Friday, August 19, 2011

Just what Perry needed to save his crumbling campaign

...Duncan

T-bagger Gov.Perry's "Texas miracle" has been a disaster for public education. He's cut $8B from the public ed budget and fired 50,000 teachers despite a glob of state oil revenues and lots of federal military dollars to spend.

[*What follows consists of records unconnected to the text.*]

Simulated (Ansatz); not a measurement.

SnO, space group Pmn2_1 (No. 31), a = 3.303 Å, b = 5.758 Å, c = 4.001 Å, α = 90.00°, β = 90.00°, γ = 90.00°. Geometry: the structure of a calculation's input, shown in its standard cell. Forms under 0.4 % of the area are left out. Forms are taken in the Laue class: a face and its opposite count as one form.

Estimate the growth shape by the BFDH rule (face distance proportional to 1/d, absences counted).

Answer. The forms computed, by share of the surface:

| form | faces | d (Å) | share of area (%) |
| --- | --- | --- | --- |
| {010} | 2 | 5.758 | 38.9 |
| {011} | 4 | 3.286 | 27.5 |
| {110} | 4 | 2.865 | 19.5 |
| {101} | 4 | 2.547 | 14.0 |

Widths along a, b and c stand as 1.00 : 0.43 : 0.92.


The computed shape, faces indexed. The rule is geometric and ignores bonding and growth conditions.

Arne Duncan rode the myth of the  "Chicago miracle" all the way to Washington. Now Duncan has jumped into the 2012 campaign with a weak jab at Perry and Texas schooling. The problem with the Duncan/Perry dust-up is --they're both worse.
But what about the fact, I responded, that on the National Assessment of Educational Progress (NAEP), Texas' fourth- and eighth-graders substantially outperformed their peers in Chicago in reading and math? "I would have to look at all the details, but there are real challenges in Texas. And like every other state, they should be addressed openly and honestly as in Illinois, as in Chicago, and everywhere else." -- Rotherham at Time
"Texas," writes Rotherham, "may be slightly below the national average, but it's doing a lot better than Chicago, which only graduates about 56% of its students."

Irony: Duncan ought to sync with his buddy Rahm in Chicago. Sinking high school test scores there have prompted Emanuel to once again, hold up Texas, with it's supposedly longer school day, as his ideal.

The real reason for Duncan's ire -- Perry is openly calling, not only for an end to NCLB/Race to the Top and for abolishing the D.O.E., he's even raised the possibility of Texas' secession from the U.S. How Duncan's boss would love to run against that!

But Arne's recent history as a political campaigner is pretty grim. Remember how he jumped into the Fenty for Mayor campaign last year to try and save Michelle Rhee's job and helped snatch defeat from the jaws of victory.Now Duncan has T-Party Republicans across the land begging: "Attack me, attack me!"



2 comments:

  1. Perry may be a joke but he's no fool. Matt Taibbi, Rolling Stone, has the best analysis of how fringe politicians like Perry can jump up and down on the corporatist policies of the Obama administration, appealing to the deep dissatisfaction of the traditional Democratic base.

    Matt was blogging about Perry's comments on Bernanke's promise to flood our economy with dollars for the next 2 years. But it applies as well to Obama's education policies -- primarily privatization, and union busting, with computers replacing many teachers -- all sponsored by corporate "ed reformers."

    From Taibbi:

    "To me this whole issue encapsulates the basic failure of the Obama administration. It has surrendered to Wall Street interests, and in doing so has allowed lunatics like Rick Perry to step into legitimate roles as critics of corrupt policy.
    ...
    Of course Perry’s gripe with QE isn’t that it boosts corporate/banking profits at the expense of the general population, but that it’s unsound economics and fiscally irresponsible – which is true as well, but that’s not the point. The point is that we’re heading into 2012 and Barack Obama is going to be owning a hell of a lot of corrupt policy. Voters who want to break up the Wall Street/government oligopoly are increasingly left with only fringe politicians as champions, and (here's my Captain Obvious observation) that blows."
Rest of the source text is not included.